That’s why I’m writing this blog. Because this “in-between” space, where your child doesn’t qualify for help but clearly needs it, can be incredibly lonely. It’s the space of hearing, “He’s fine at school,” while you absorb the aftershocks at home. It’s having referral and referral rejected and sitting in front of professionals who say, “Let’s monitor and reassess in six months,” when you’ve been monitoring for years already.
This blog isn’t about chasing a label. It’s about creating a space for stories like ours, stories that don’t fit into neat checklists but are real and raw. It’s for parents who live in the margins, who are told their instincts are overreactions, or that “nothing’s wrong,” even when their whole life says otherwise.

I’ll be sharing our story. Not with tidy conclusions, but with honesty. I want to speak the parts of this journey that are often invisible. The exhaustion, the second-guessing, the beauty, the guilt, the impact on the rest of the family, the deep love, and the long wait for understanding.
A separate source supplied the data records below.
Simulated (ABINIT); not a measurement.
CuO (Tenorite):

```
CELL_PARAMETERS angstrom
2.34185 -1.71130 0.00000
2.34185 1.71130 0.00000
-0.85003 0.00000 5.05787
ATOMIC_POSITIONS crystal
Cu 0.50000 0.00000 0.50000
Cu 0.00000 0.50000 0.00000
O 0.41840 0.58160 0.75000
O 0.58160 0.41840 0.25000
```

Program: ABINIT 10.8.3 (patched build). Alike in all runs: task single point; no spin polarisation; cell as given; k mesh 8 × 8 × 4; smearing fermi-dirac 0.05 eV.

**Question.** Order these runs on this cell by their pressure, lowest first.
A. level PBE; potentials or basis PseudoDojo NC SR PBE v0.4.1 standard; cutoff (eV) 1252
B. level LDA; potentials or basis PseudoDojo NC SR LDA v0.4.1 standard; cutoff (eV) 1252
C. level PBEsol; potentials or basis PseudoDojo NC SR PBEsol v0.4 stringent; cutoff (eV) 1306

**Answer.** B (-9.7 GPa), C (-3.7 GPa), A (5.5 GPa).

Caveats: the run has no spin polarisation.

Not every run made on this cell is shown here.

If you’re walking this same road, I want you to know you’re not alone. My son is not broken. He doesn’t need fixing. He just needs understanding, space, and support, like every other child.
Let’s begin.








I can understand your experience. My son, too, was born screaming almost 50 years ago. It was trial and error and second guessing what was wrong. It's a journey where we have had to put our own ideas of what parenting this particular child would be like and begin learning a whole new 'language'! And, it will bring so many positive, joyous experiences.